Skip to content

RFC 3492: IDNA Punycode implementation

License

Notifications You must be signed in to change notification settings

cfcs/ocaml-punycode

Repository files navigation

ocaml-punycode Build status

RFC 3492: IDNA Punycode implementation. It deals with full DNS domain names and their individual labels, and as such can be used for encoding/decoding these, but it does not expose a generic Bootstring or Punycode implementation.

Domain name / label validation is provided by Hannes Mehnert's domain-name library

String handling and Unicode support comes courtesy of David Bünzli's astring and uutf libraries.

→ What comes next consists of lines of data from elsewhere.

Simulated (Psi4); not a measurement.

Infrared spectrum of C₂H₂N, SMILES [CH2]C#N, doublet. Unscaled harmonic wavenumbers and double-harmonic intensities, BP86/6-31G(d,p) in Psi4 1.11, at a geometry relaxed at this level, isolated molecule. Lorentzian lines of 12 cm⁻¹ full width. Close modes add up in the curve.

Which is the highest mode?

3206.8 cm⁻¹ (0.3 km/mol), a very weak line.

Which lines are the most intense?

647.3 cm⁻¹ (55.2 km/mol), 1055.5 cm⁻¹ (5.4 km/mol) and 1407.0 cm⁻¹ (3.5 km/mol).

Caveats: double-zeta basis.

Please report any issues or requests for additional features on the issue tracker.

Interface:

(** {1 Error messages} *)


type illegal_ascii_label =
  | Illegal_label_size of string
  | Label_contains_illegal_character of string
  | Label_starts_with_illegal_character of char
  | Label_ends_with_hyphen of string

type punycode_decode_error =
  | Overflow_error
  | Invalid_domain_name of string
  | Illegal_label of illegal_ascii_label

type punycode_encode_error =
  | Malformed_utf8_input of string
  | Overflow
  | Invalid_domain_name of string
  | Illegal_label of illegal_ascii_label

val msg_of_encode_error : punycode_encode_error -> [> `Msg of string]
(** [msg_of_encode_error err] is [err] transcribed to a [Rresult.R.msg],
    making it easier to display the error and use it with the Rresult monad.
    Can be used like this:
    [R.reword_error msg_of_encode_error (Punycode.to_ascii "example.com")]
*)

val msg_of_decode_error : punycode_decode_error -> [> `Msg of string]
(** [msg_of_decode_error err] is [err] transcribed to a [Rresult.R.msg],
    making it easier to display the error and use it with the Rresult monad.
    Can be used like this:
    [R.reword_error msg_of_decode_error (Punycode.to_utf8 "example.com")]
*)


(** {1:unicode2punycode Unicode -> Punycode}*)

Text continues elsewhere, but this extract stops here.